JuliaGaussianProcesses / Stheno.jl

Probabilistic Programming with Gaussian processes in Julia
Other
336 stars 26 forks source link

Simple linear algebra for CompositeGP construction #216

Open ElOceanografo opened 2 years ago

ElOceanografo commented 2 years ago

Would it be desirable to have methods for dot and matrix multiplication to form linear combinations of vectors of GPs? This could make it much easier to programmatically construct composite GPs for things like spatial factor analysis. MWE is below; I can turn this into a PR if wanted...

using Stheno, AbstractGPs
import LinearAlgebra: dot
import Base: *

dot(x::Vector{T}, ff::Vector{G}) where {T<:Number,G<:AbstractGPs.AbstractGP} = sum(x .* ff)
*(A::Matrix{T}, ff::Vector{G}) where {T<:Number,G<:AbstractGPs.AbstractGP} = Stheno.cross([dot(A[i, :], ff) for i in 1:size(A, 1)]) 

f1 = @gppp let
    ff = [GP(SEKernel()) for _ in 1:2]
    a = [0.5, 2.0]
    f3 = dot(a, ff)
end

f2 = @gppp let
    ff = [GP(SEKernel()) for _ in 1:2]
    A = [1.0 2.0; 3.0 4.0]
    f3 = A * ff
end
willtebbutt commented 2 years ago

This seems like a good idea. I think your proposal for the definition of dot is correct, but I think the multiplication one ought to just produce a vector of GPs, rather than a single GP.
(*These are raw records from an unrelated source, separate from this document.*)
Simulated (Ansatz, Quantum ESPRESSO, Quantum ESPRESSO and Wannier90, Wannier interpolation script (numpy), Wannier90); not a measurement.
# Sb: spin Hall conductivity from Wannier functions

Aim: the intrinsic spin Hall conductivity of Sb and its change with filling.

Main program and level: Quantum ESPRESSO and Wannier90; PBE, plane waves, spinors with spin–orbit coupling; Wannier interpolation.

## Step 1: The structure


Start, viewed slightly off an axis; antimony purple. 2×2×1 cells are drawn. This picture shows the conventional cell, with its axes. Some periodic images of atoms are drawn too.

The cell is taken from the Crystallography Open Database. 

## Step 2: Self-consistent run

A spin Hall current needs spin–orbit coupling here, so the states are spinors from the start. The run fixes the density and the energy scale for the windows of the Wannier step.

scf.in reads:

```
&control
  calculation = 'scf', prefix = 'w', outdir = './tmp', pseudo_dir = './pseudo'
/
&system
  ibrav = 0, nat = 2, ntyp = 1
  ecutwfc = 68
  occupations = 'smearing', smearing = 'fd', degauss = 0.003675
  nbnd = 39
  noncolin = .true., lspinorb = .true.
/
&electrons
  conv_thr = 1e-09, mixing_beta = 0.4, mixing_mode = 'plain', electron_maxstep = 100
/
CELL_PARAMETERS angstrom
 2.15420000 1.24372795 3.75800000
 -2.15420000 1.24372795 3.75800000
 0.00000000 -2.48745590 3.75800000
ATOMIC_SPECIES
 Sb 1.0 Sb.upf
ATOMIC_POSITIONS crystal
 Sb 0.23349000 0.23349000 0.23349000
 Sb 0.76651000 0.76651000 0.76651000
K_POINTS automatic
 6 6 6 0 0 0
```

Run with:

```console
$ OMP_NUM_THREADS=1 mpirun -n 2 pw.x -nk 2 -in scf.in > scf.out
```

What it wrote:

Either way, very happy to review a PR that implements this stuff.

ElOceanografo commented 2 years ago

Ok, I wasn't totally sure about using cross for the matrix-multiplication case myself. The use case I'm picturing is something like the second model in the readme (with one latent GP and two outputs). I'd like to be able to do something like this:

f = @gppp let
    # Define a smooth latent process that we wish to infer.
    f = GP(SEKernel())

    # Define the two noise processes described.
    g = x->sin.(x) .- 5.0 .+ sqrt.(abs.(x))
    noise1 = sqrt(1e-2) * GP(WhiteKernel()) + g
    noise2 = sqrt(1e-1) * GP(3.5, WhiteKernel())

    # Define the processes that we get to observe.
    # These two lines are from the example
    # y1 = f + noise1
    # y2 = f + noise2
    # These two lines are supposed to do the same thing, conceptually 
    A = [1 1 0;  1 0 1]
    y = A * [f, noise1, noise2]
end;

The goal would be making it easier to define models with arbitrary numbers of latent and observed processes, without having to manually define y1, y2, ...yn.